The Future of the Arab Spring: Civic Entrepreneurship in Politics, Art, and Technology Startups by Maryam Jamshidi
Showkat Ahmad Dar
In the introductory chapter of the book titled ‘Introduction’ (pp.1-4), the author has beautifully initiates with the aims, objectives, methodology and framework of the book. The author tries to bring forth the revolutions caused by the Arab Spring including innovative approaches to political mobilization and popular resistances which took the ruling regimes by surprise. The author holds that she has chosen the organizations from the six countries viz. Tunisia, Egypt, Libya, Yemen, Bahrain, and Syria, ‘to encourage further study and examination of the growing trend in civic entrepreneurship throughout the Arab World’. (p.3) The chapter one is followed by ‘A Short History of Arab World and the Arab Spring’ (pp.5-22) which forms the chapter second of the book. This chapter, as the author rightly maintains, provides a short history on the region and the events erupted for the revolution in the above mentioned six countries. The author has framed the chapter under one heading, “The Arab Spring Erupts” (pp.8-22) followed by seven sub-headings. The first six subheadings are titled on the names of the countries in focus and the seventh subheading reads “Euphoria Turns Sour” (pp.16-22). The chapter discusses, briefly but in a comprehensive manner, the beginning of the Arab Spring in Tunisia and how it passed to other regions of Arab and later how this euphoria turns into despair.
The third chapter titled “Revolution, Ideology, and Democracy”, (pp.23-43) as maintained by the author, ‘explores how the Arab Spring has redefined prevailing notions of revolution, ideology and democracy and how this relates to the rise of civic entrepreneurship in the region’. (p.4) The author discusses the emergence of three trends—“Revolution”, “Ideology” and “Democracy” and examines why these trends fail to accurately capture the Arab Spring. (p.23) It also demonstrates, maintains the author, how civic entrepreneurism challenges these approaches and formulates the concepts of revolution, ideology and democracy in ways that better reflect the nature of the region’s uprisings. (p.23)

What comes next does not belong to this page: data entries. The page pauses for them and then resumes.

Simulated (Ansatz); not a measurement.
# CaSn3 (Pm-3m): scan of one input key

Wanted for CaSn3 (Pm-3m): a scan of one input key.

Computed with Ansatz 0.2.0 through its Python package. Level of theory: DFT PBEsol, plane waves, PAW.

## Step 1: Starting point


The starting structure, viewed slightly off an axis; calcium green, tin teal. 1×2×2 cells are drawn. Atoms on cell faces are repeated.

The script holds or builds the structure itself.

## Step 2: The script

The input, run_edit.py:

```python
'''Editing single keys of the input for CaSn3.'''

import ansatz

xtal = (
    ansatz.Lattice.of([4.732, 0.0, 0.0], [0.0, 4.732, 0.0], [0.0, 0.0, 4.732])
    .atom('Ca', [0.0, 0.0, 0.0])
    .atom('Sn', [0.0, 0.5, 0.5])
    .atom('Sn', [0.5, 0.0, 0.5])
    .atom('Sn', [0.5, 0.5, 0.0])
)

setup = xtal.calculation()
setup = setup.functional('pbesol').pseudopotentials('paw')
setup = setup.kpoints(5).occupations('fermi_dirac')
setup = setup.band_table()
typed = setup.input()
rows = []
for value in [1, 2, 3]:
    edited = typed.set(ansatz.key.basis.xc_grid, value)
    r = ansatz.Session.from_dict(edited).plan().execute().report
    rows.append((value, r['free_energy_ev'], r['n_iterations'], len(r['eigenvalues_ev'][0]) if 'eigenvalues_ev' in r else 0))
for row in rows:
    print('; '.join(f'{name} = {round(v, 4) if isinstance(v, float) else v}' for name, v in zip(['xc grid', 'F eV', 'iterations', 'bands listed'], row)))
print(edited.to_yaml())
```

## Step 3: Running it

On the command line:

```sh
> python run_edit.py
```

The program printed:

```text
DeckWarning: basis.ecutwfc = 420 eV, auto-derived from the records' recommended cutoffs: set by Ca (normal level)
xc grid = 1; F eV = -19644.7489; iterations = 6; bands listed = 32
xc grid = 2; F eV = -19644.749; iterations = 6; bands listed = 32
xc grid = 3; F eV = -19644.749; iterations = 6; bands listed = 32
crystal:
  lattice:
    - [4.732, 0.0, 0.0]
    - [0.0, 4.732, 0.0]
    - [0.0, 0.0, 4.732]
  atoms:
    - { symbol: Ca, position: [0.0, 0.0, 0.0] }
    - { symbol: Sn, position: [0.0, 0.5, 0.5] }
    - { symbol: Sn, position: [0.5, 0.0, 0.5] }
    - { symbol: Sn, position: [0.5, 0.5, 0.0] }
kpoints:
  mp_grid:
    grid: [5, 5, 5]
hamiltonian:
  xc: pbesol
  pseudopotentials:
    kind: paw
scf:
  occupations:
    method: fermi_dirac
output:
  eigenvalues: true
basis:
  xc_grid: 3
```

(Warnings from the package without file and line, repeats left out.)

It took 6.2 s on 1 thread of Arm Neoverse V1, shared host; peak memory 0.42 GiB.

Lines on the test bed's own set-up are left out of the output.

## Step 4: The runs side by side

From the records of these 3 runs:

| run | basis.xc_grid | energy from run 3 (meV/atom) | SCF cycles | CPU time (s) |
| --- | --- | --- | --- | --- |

Chapter Four “Civic Entrepreneurship in Politics and Society”, explores some of the countless, groups, movements, organizations, initiatives working on political and social issues in many Arab Spring countries. It examines the rise of issue-based movements and citizen-organized local councils under the seven sub-headings: Public Squares (pp.46-50); Local Citizen Councils (pp.50-53); Political and Social Movements (pp.53-61); Strengthening Civil Society, Supporting the Youth (pp.61:64); Women’s Issues (pp.64-68); Volunteerism (pp.68-74); and, Internet Activism (pp.74-76).
Chapter Five, “Civic Entrepreneurship in Art and Culture” profiles a small selection of the many artistic and cultural initiatives and forms of creative civic entrepreneurship that have emerged since the start of Arab Spring. The author outlines various innovative enterprises used by the common masses to express and demonstrate anger and voice against their regime, through their hitherto hidden traditional art and culture under the following four subheadings: Creative Resistance (pp.78-82); Street Graffiti (pp.82-85); Video and Film (pp.85-90); and, Music and Dance (pp.90-100). For the author believes that ‘the Arab Spring has not only been a political, social and economic revolution; it has also been a cultural and artistic one’. (p.77)
In the sixth chapter, “Civic Entrepreneurship in Technology Startups”, which forms the third section of the book, the author reflects the Arab Spring’s spirit of collaboration under the following six startups: Saphon Energy(pp.103-106); 18 Days in Egypt (pp. 106-108); Wadeeny (pp. 108-109); Souriali (pp.109-111); Syria Untold (pp.112-113) and Qabila Media Productions (pp.113-114). Thus, author tries to explore how entrepreneurship is connected with the business world and how the entrepreneurs work for themselves and create their own business.
In the Seventh and last Chapter, “Conclusion: Will Spring Be Eternal?” (pp.115-116), the author poses question about the fate of Arab spring. Giving importance to the civic entrepreneurship, the author concludes that the absence of civic entrepreneurship would end the region’s revolutions and send individuals back into the private sphere with placing the fate of these countries in the hands of a privileged few.
The book is very interesting and significant in which the author has logically discussed the events related to the future of Arab Spring with special reference to the civic entrepreneurship and has indeed opened new vistas to contemplate on other initiatives of the Arab Spring. The book is a great academic contribution from the author and the subject discussed is equally beneficial for students as well as scholars of Social Sciences in general and particularly those who are working on the Arab Spring and MENA region.